I’m new to nvidia HPC compilers. My goal is starting to move to GPU (we have just acquired à A100GPU). I try first to profile a fortran HPC code with the -pg option of pgfortran but I can’t build the binary. I get
/usr/bin/ld: cannot find -lpgnod_prof_g
and they are no libpgnod_prof_g* file under /opt/nvidia
Installed from rpm in CentOS8, 20.9 or 21.2 versions.
Any help welcome.
Sorry about that. Gprof profiling was disabled for a bit after we disabled the old pgprof profiling. It should be available again in an upcoming release.
In the meantime, you can try using Nsight-Systems (nsys profile -b dwarf <a.out>). The CPU profile can be viewed by opening the generated profile in the GUI and selecting the CPU view (top-down, bottom-up, flat) in the “Events” tab. Note that it’s helpful to compile your code with “-g” or “-gopt” to have the Dwarf symbols available to the profiler.

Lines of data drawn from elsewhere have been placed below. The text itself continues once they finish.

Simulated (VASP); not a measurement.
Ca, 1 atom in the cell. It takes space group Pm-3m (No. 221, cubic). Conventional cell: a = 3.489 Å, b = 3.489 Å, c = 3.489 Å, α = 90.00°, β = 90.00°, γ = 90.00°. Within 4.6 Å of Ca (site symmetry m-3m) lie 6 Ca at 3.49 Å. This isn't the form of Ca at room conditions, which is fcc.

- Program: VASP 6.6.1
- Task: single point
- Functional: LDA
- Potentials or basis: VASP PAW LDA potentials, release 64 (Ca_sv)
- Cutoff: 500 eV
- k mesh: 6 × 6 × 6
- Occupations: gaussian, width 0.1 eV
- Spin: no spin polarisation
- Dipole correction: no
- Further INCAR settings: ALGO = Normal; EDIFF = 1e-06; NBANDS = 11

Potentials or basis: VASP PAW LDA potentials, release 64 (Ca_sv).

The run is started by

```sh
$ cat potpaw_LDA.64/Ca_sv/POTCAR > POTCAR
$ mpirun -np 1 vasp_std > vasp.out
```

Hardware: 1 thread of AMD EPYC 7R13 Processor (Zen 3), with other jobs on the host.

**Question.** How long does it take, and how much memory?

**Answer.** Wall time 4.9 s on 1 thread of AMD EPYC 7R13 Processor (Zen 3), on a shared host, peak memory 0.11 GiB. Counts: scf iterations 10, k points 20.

thanks for your answer. Indeed I have a workshop this week and a GPU Hackathon with… nvidia support! I was trying to be ready before starting this morning…
I’ve used nsys but it do not seams to be very stable… With my parallel code it ends with a memory error in the provided openMPI libs (fails on 32, 16, 8 and 4 processes). It runs on 2 processes buts seams to be stuck after my mpi_finalize call…
The code alone runs what ever the number of cores.
[tenibre-gpu-0:432348] Signal: Bus error (7)
[tenibre-gpu-0:432348] Signal code: Non-existant physical address (2)
[tenibre-gpu-0:432348] Failing at address: 0x7fe1c4b2c280
[tenibre-gpu-0:432348] [ 0] /opt/nvidia/hpc_sdk/Linux_x86_64/ 20.9 /comm_libs/openmpi/openmpi-3.1.5/lib/libopen-pal.so.40(+0x9cc3a)[0x7fe1ea2ebc3a]
Sorry, I’m not sure what’s going on here. Nsight-systems does have issues when the profile gets very large. You might need to increase the sampling period or run fewer time steps.
From “nsys profile --help”:
--sampling-period= Possible values are integers between 4000000 and 125000. The number of CPU Instructions Retired events counted before a CPU instruction pointer (IP) sample is collected. If configured, call stacks may also be collected. The smaller the sampling period, the higher the sampling rate. Note that lower sampling periods will increase overhead and significantly increase the size of the result file(s). Default is '1000000'. Application scope.
Another fall back CPU profiler is “perf”, though I haven’t used it much myself nor know if it will handle multiple ranks. Or if you have access to Score-P or TAU, they usually can handle large MPI programs.
I’m assuming you’re attending the HZDR/Julich Hackathon? Julia and Mazhgan usually try to have folks from the profiler team available if you have questions, though with the time zone differences I’m not sure.
One thing I thought of is are you running “nsys profile mpirun” or “mpirun nsys profile”? Using nsys before mpirun is the correct form.
--sampling-period is only available in 21.2 version, not in 20.9 and I have another problem with the 21.2 SDK version.
One of the problems was that nsys was filling /tmp with gigabytes of datas. I set TMP, TMPDIR and TEMP to alternative storage and create a link from /tmp/nvidia to a larger storage area. I’ve launch the profiling on only one process with:
mpirun -np 1 nsys profile --stats=true --sample=cpu ./my_app: -np 15 ./my_app
and i have generated a report. Now I have to explore the datas…
I got a similar error whenever I enable the
-Minstrument compiler flag:
/usr/bin/ld: cannot find -lpgnod_prof_inst
Is this related?
Yes. -Minstrument will use the same instrumentation as is done with -pg.